The right of any group to perpetuate a culture by exposing, training, teaching its youth the ethic of the previous generation is a vital aspect of being a free people.  America was established as a Christian nation, with a Judeo-Christian ethic derived from the Old and New Testament.  The policies that came out of the cultural debate were good, right, and just to the extent that the ideals of the Judeo-Christian ethic were properly and rightly instituted.  But, this ethic has been eroded by Federal law (mainly by Judicial fiat), as it mandated other moral systems be instituted superior to the Judeo Christian ethic.  This interpretation of Constitutional principle and intent was done without the consent, and in fact, in opposition to the will of the people and the history and heritage of the nation.
My reasoning opposing the notion of our nation being transformed into an anarcho-capitalist Libertarian nation without laws, governed by market forces includes the following:  We were established as a Constitutional Republic, and organized around the Judeo-Christian ethic.  It is proper and moral for every nation to organize its society around the ethical system of its founders.
It is impossible to avoid the imposition of a group system of rule since; 1) men will naturally organize into groups of nations, states, counties, and cities, regardless of whether we have moral compunctions about another person having authority over us or not.  2) There is no need to capitulate to a lawless state because of the imperfection of law, or objections of a minority.  I believe the Judeo-Christian ethic is at its core the most complete and correct standard of human organization, and thus it is only a matter of honest debate and sincere attempts to implement the prescription of scripture that will eventually produce a society that reflects the perfection represented by the Holy Bible.

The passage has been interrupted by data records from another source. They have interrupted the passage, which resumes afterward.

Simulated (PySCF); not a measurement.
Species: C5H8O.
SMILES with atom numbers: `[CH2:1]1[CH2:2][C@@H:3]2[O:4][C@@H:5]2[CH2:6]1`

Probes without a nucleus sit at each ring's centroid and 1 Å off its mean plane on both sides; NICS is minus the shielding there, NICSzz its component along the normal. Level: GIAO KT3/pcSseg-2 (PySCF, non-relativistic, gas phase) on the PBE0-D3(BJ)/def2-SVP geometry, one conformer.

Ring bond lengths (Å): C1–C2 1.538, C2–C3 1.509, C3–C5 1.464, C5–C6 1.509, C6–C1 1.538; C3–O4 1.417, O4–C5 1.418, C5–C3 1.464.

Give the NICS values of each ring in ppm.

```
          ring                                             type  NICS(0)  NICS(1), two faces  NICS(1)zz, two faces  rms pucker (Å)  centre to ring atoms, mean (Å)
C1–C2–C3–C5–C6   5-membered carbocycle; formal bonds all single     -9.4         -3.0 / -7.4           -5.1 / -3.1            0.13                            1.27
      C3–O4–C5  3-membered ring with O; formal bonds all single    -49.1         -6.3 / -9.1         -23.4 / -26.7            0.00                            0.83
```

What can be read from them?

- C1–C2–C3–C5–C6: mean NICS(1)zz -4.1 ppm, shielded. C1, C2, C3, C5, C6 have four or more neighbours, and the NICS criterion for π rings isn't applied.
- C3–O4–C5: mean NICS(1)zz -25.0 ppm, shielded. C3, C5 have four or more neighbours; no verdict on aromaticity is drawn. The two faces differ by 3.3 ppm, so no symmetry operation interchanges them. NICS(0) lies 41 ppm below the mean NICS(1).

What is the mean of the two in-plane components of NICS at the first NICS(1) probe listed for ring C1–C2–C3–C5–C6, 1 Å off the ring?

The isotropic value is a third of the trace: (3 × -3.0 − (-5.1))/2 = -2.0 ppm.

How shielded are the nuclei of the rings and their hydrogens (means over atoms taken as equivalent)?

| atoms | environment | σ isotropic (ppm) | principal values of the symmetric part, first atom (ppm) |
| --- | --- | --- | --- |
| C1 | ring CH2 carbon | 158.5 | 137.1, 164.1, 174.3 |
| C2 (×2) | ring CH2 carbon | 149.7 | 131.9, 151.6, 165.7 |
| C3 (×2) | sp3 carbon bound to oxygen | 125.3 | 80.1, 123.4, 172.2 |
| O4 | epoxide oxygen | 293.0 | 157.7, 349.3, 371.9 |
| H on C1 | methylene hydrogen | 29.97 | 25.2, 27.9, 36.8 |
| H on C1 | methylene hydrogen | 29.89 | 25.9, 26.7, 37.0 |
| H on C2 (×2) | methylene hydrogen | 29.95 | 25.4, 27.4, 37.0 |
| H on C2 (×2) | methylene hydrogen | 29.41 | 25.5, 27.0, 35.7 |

I do not believe these assumptions contradict the notions of freedom as long as there is freedom of movement, and there is no coercion to believe a particular doctrine.  The law arising from scripture should be validated as good and true simply by observing the fruit of its implementation.  I believe parents have the right, and in fact a duty, to indoctrinate their children into their faith, but parents should also teach a child to examine the entire body of world ideas.  Children should be taught to think critically, reason, evaluate an argument based on fact, and to challenge the validity of fact.
I personally don’t think that Christianity has done this to the degree of detail is necessary to validate the faith on a logic and fact basis.  But, even without filling in all the details, the effect of following the Judeo-Christian ethic on a man’s life is so beneficial, that the life results alone are sufficient to validate the value of the faith.
The lack of a full explanation of the drama and play that led to the creation and crucifixion drove me on my own vision quest to develop my own narrative and theories of creation/spirit/nature that have allowed me to believe as I do.  I have documented by theory at www.theoryofabsolutes.com, and I believe that ideas might make it be easier for the Christian worldview to compete on the level of logic with the science-based religion of today.  Until the time when we adopt a narrative that justifies our faith from consciousness, to substance, to morality, to faith, to salvation, we will continue debating across a philosophical divide with the scientific world.  We currently use a common language, but with disparate referents, with our discussions coming to no agreement because of the lack of a philosophical terrain that smoothly connects worldviews.  I believe my theory allows that smoothing.  Time will tell if my ideas will change anything.  (I realize it’s a long shot.)
Possibly my assumption of the workability of organizing the nation so that people of different faiths, customs, and social organizations migrate and associate to various towns, counties, and states to test the workability of their choice of lifestyle is incorrect.  And possibly my assumption is incorrect that the Judeo-Christian ethic most correctly reflects the natural law upon which men were designed.  Obviously, I think that my arguments about community and their right to choose and enforce local ethics is correct.  If there is no need for any group organization on any level, then my argument fails.  If in fact every community should be organized around market principles only, and every community operates best this way, then no community should be organized around a law, judiciary, and executive system.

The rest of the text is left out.